In this paper we have described a novel model to predict battery availability in mobile devices. The basic idea is to exploit past device owners activity and relevant device state variables with a two-phase approach, which includes feature extraction/selection techniques on one hand and regression models and machine learning classifiers on the other hand.

Preliminary experiments performed using mobile phone usage data from the Device Analyzer data-set and comparisons against the estimation model published in [14] yielded encouraging results. Our model was able to reduce the MSE metric, and hence estimations are more accurate. This is in line with our utmost objective, which is quantifying future energy availability in mobile devices in order to consider them as first-class resource providers in state-of-the-art edge computing paradigms such as Dew Computing.

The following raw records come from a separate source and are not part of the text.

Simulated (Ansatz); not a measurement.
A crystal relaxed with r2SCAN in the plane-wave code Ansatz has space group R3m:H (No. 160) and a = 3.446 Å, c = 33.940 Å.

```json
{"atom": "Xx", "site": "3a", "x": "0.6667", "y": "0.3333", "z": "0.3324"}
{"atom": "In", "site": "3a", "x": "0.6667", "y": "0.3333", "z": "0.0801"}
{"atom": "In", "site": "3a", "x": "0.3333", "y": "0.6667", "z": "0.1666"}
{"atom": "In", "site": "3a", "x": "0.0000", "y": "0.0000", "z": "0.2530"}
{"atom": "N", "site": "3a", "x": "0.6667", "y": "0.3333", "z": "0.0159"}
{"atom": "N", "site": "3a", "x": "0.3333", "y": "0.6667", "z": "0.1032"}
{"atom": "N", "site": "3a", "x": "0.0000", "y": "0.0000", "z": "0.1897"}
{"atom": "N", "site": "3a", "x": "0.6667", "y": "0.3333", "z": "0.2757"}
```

Future work involve generalizing our results with more test cases. Concretely, we need to test the per-user accuracy of our model using device activity from several device owners. Fortunately, the Device Analyzer data-set contains many users with activity data spanning several weeks and even months. As an aside, models to fill in the potential missing activity data must be developed (e.g. days for which activity data is missing due to the device is off). In addition, other Machine Learning models can be used in order better capture the intrinsic relationships between features, so as to come up with more accurate predictions. Specifically, we will analyze a recurrent neural network (NN) known as Long Short Term Memory (LSTM) [15]. As Recurrent NN predictions depend on previous states, LSTMs are very effective for predicting state sequences [16], hence all previous states can be taken into account. Finally, we could also compare our results against battery estimation models from the industry, such as those behind battery manager applications in the Google Play Store.